You obviously can’t always get replacements for things and you’ll need to mock and I get that. I just prefer to not use them if I can.
Also, TDD advocates love saying, you’re just not doing it well or you just don’t know enough.
I get it, you love TDD and it works for you and more power to you.
I definitely believe in testing and having resilient tests that will minimize changes upon refactoring, but TDD doesn’t work for me for most of the work I do. It works for some and I love it when it does, but yeah … sorry random long ramble.
After many failed attempts at TDD, I realized/settled on test driven design, which is as simple as making sure what you’re writing can be tested. I don’t see writing the test first as a must, only good to have, but testable code is definitely a must.
This approach is so much easier and useful in real situations, which is anything more complicated than foo/bar. Most of the time, just asking an engineer how they plan to test it will make all the difference. I don’t have to enforce my preference on anyone. I’m not restricting the team. I’m not creating a knowledge vacuum where only the seniors know how yo code and the juniors feel like they know nothing.
Just think how you plan to test it, anyone can do that.

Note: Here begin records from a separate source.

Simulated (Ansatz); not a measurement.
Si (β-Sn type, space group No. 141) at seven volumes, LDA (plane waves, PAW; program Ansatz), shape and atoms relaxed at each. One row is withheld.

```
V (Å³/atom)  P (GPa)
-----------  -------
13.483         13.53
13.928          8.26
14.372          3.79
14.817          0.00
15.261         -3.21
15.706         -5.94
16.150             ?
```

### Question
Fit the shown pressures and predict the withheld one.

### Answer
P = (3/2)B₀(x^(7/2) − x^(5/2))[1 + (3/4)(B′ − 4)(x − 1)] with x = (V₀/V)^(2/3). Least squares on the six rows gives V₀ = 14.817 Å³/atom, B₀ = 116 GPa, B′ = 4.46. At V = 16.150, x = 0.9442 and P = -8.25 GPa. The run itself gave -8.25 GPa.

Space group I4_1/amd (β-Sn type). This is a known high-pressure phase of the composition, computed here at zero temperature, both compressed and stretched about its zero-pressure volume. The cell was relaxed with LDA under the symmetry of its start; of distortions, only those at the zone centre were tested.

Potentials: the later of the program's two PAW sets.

This reminds me when a senior engineer asked me to write exception handling on a one-off python script, not a production code - just a script devs can use internally. The “handling” was that the program should exit when a file is not found. He wanted me to
try
the file open,except
the file error, print “file not found” message and exit(1).Guess what, genius. Python already does that for you. No need to write an extra wrapper needlessly.
Also, I hate mocks. I spent so long learning all the test doubles to pass interviews: what’s the difference between a spy, fake, stub, mock, etc.
Oh good grief. I haven’t even heard of half of those, and I’ve been writing code longer than most interviewers.
Also doing it with dependency injection and all that.
After struggling with several DI frameworks, I’ve come to the conclusion that DI is far too opaque and unpredictable to be useful.
OOP is also intentionally opaque, mind you, but debuggers can see through it if necessary, so that’s fine. DI, on the other hand, is opaque even to debuggers!
I much prefer having an in-memory database than mock what a database does.
I much prefer using the same DBMS for tests as the one used in production. That way, I can use its special features (like arrays as query parameters), and avoid bugs resulting from differences between DBMSes (which would only appear in production).
You obviously can’t always get replacements for things and you’ll need to mock and I get that. I just prefer to not use them if I can.
Indeed, and you usually can. Even if your system involves a bunch of services that normally run on different machines, who says you can’t spin up instances of them as part of the test? Tests are arbitrary code and can do anything that any other program can do, including starting subprocesses. Just be sure to terminate them once the test is finished, even if it fails.
I like to mock up dependencies with Docker Compose, then run all the tests against that. Keep the compose file in the repo, of course. I don’t tend to build a lot of real unit tests unless I’m doing something very novel and self contained. When you’re just assembling a service out of REST libraries and databases, integration testing is mostly what you want.
TDD is actually helpful once you get the hang of it.
Yeah but getting the hang of it is the hard part. I don’t know any dev in my company or my circle that uses it; we all did learn about it alright.
It is a lifesaver in some cases
I actually love using TDD in my real life development job…
Years of experience speaking:
- Make it work
- Make it right
- Make it fast
If your end results are following this pattern, no one gives a fuck how you do
Make it maintainable should be up there too.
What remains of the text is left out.